Lewis Parsons spends his days as a librarian based in scenic coastal New England. He got his start by reading the Atlas (really). Terry Pratchett dragged him along the rough adolescent years, which he spent immersed in Discworld. Along the way he discovered science fiction by way of Mary Shelley, . He thinks Gilgamesh is the greatest story ever told. He writes about games libraries at @LewisP7641

Lewis Parsons spends his days as a librarian based in scenic coastal New England. He got his start by reading the Atlas (really). Terry Pratchett dragged him along the rough adolescent years, which he spent immersed in Discworld. Along the way he discovered science fiction by way of Mary Shelley, and of course found the magic of J.K. Rowling. He went on to study History and literature with no particular career aims; and was talked into the Rutgers University MLIS program in 2012. He thinks Gilgamesh is the greatest story ever told. He writes about games, politics, films and libraries at @LewisP7641 . He aims to write a YA bestseller before the age of 60.


It’s been three years since Sir Terry Pratchett left us much too early at the age of 66, surrounded by his family and his cat at his home in England. Pratchett was and remains one of the great pillars of modern writing. In terms of reach, world-building, or simply quality of his prose and characters, few reach the heights he managed in his long career that spanned nearly 70 books. This career included of course the immortal Discworld Series, spanning 41 books, but also excellent work for children and teenagers, as well as biting and incisive agitprop, lectures, editorials, and other nonfiction; something not often accomplished by writers who get classified as mere “genre” authors, a distinction he fought tooth and nail with his characteristic feistiness.

This April, Sir Terry would have turned 70 years old, and based on his productivity would have given us many more wonderful works in and out of Discworld. As he said, “No one is actually dead until the ripples they cause in the world die away.”

Even though he has left us, his ripples have not. The final Discworld book, The Shepard’s Crownwas published posthumously and was a fitting, touching conclusion to the series, and the 2017 BBC2 produced–documentary Back in Black offered closure to fans clamoring for a never-finished memoir. The future offers even more promising work in the pipeline. Mort, the fourth and one of the most influential Discworld novels, is reportedly being produced for a feature film adaptation written by Terry Rossio.

Perhaps the biggest news recently is a BBC- and Amazon-produced adaptation of Pratchett’s sensational collaboration with one of the other great minds in fantasy, Neil Gaiman. Gaiman himself (of American Gods fame) is writing and acting as show runner for a six-part Good Omens series coming in 2019. The series has wrapped primary filming as of March 2018 and will feature a sensational cast including David Tennant, Michael Sheen, and Jon Hamm. The show is also being produced by Pratchett’s longtime assistant and friend Rob Wilkins, and was allegedly a posthumous wish from Pratchett to his friend Neil Gaiman, who has approached the project with vigour and care befitting his close relationship with Sir Terry.

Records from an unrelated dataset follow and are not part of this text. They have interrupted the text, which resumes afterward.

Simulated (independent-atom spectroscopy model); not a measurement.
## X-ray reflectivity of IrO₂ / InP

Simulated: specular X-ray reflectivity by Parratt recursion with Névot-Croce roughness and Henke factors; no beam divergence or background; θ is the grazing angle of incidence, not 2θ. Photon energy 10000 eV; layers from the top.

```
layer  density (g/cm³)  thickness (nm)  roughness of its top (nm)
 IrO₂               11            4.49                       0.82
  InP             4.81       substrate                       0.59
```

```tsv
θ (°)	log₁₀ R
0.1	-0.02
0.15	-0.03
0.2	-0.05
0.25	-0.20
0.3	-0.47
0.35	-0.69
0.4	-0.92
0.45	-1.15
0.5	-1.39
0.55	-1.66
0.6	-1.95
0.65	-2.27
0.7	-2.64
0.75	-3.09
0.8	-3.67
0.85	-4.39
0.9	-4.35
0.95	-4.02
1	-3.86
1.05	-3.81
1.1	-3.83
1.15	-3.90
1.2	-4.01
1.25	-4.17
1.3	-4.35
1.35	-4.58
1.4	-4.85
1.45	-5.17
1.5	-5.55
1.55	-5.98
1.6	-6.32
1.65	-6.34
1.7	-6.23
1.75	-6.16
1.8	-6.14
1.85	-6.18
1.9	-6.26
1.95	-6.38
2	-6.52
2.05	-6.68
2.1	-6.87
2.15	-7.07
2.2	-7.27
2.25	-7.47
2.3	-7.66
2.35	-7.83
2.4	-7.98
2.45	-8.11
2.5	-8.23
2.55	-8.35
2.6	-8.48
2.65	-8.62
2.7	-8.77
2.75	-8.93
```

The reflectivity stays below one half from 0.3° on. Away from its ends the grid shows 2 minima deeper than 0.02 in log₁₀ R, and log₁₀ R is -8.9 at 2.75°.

With all these exciting projects on the horizon, what does the man’s words and legacy mean in 2018? A world feeling increasingly divided, cynical, and with technology seemingly increasing this divide by disruption of traditional life and creating information bubbles online? We need a fantastical satirical lens that steps back from our everyday experiences more than ever.

Personally, Sir Terry was important to me. He was, along with Tolkien, the author that made me a reader and a librarian who takes a stab at writing in his free time. It was his humor, his heart, and his characters that drew me in. It felt like Dickens in a fantasy world, taking aim at social ills through massive mainstream popularity with his unique brand of moral outrage. He taught me to question, get angry, but never give up. He was affable and good natured, but did not suffer fools. Sam Vimes made me righteous, and Small Gods taught me to question things with my own critical eye.

Pratchett was a humanist in the vein of Kurt Vonnegut, never failing to believe in humanity’s capacity for screwing up or doing good. His work often involved heavy material like death, oppression, sexism, and poverty. Characters that would cause problems by simply acting like humans: good, bad, or indifferent. However, his work wasn’t cynical. It didn’t discard people, it expressed a hope in the potential of people and what they can do as he poked fun at our foolishness and worst impulses. Throughout 41 Discworld books and all the others he wrote outside of Discworld, he took on every issue humans confront in our society and our lives, and these are issues that need to be addressed today, maybe even more so. Sexism, prejudice, populism, snobbery, and education: he tackled them all with a heart of gold and a seething anger at unfairness.

Despite this, it wasn’t preachy. It was aggressive empathy on and off Discworld. Pratchett understood why people could make mistakes but still be worthy of respect, or disagree with someone likewise. The villains in Discworld may be misguided individuals that we can see aspects of ourselves in, and are rarely flat-out “evil” for the sake of storytelling convenience. He even made death itself an empathetic character. Death, the ultimate enemy of mankind, was far from a simplistic “evil” character on Discworld. He enjoyed curry, cats, and would indulge people’s last wishes and questions.

Pratchett famously was an atheist, or at least an agnostic humanist. And while he poked at organized religion in his writing, he again always treated the characters involved as full humans who had their own experiences and reasons for believing in whatever they chose. While he wrote ethics that came from characters and societies trying to share the world together, such as in his Carnegie medal–winning “Amazing Maurice and his Educated Rodents,” wherein the rodents come up with morality before belief.

In our increasingly divided world, we need these ideas. We need this perspective and this train of thought. We all need to be firm thinkers and have our values and perspective, but also keep our empathy and remember that we are dealing with other real humans who feel, hurt, and love just as we ourselves do. Be firm, thoughtful and kind, and campaign against wrong. We should all strive to be more Terry.